Maybe. The thing about digital cameras is the cheap ones use a really crappy CCD and you're almost better off with a VHS tape, as the CCD is noisy, especially indoors or in low light, which where most people shoot (indoors is low light, always).
Panasonic and Canon make the best DV cameras. Panasonic is more expensive, but has 3-CCD lenses. Canon is a bit lower cost, and uses a 1-CCD lens with a special color filter system (DiGIC). My mother and father each have a Canon, and those are just wonderful cameras. They can even double as pass-through capture devices. I'm truly impressed by their quality, even in low light. My mother has the ZR90, I helped her pick it out two years ago, did a lot of research and in-hand testing of cameras at the time.
Be sure to pay attention to OPTICAL ZOOM on a camera, not digital zoom. Optical zoom is true zoom, gets you closer, digital zoom is just doubling pixels, and doesn't look very good. After 2x-4x or so worth of digital zoom, it's all blocky.

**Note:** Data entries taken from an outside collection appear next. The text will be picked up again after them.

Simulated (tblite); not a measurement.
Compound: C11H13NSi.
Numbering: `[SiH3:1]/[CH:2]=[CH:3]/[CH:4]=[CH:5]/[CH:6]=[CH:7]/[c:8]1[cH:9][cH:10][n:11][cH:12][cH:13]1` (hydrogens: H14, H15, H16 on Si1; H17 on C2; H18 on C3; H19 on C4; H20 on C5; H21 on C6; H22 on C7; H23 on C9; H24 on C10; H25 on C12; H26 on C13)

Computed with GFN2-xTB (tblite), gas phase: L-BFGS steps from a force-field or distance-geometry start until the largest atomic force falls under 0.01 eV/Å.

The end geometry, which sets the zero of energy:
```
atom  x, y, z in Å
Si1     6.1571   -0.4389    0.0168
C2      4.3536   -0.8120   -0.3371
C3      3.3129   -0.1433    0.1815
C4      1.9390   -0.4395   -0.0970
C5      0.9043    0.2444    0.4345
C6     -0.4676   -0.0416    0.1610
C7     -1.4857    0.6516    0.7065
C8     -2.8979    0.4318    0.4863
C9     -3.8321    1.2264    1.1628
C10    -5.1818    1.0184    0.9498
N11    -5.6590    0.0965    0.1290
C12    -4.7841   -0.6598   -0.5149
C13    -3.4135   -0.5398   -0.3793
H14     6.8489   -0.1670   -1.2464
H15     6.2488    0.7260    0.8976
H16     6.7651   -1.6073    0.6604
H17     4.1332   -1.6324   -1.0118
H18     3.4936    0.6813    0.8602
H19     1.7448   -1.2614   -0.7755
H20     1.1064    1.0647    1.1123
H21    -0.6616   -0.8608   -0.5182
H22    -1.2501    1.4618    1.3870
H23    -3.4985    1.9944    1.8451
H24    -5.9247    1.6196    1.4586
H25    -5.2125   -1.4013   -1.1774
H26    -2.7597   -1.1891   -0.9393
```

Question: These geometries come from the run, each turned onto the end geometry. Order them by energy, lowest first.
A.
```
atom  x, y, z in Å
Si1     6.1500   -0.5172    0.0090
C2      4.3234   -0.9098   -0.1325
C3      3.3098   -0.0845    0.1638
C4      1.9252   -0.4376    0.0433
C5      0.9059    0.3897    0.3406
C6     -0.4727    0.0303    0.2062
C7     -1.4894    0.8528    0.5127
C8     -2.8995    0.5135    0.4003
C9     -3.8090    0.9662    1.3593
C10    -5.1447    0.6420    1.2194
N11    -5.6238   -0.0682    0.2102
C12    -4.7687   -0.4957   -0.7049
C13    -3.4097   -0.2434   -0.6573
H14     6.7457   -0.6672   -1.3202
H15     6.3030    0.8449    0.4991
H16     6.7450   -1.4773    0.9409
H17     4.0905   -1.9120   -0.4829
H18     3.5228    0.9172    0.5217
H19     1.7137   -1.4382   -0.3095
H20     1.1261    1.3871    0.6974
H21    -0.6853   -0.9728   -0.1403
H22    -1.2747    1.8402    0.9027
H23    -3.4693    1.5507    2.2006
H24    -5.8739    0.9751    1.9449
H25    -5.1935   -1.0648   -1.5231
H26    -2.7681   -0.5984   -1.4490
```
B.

Buy a digital video camera in stores. The Internet is full of "good prices" that are scams on digital cameras. They take forever, or refuse to sell to you if you don't buy their "special" package that doubles the price of the unit. Many charge for the camera, but don't send you the box or batteries or anything, raping you if you try to buy them later. The only worthy online camera vendor is somebody you can trust like bhphotovideo.com, maybe. I just assume run to Best Buy or Circuit City or wherever.
It looks like the Canon ZR200 is $350 at Best Buy. I'd say to spend as much as you can on a nice Canon ZR-series unit.
And remember to buy a camera to be a camera. Not a walkman or digital camera or telephone or whatever. Just a good camera that is supposed to be a camera. I strongly suggest taking a good hard look at the Canons. I want to buy one myself in due time.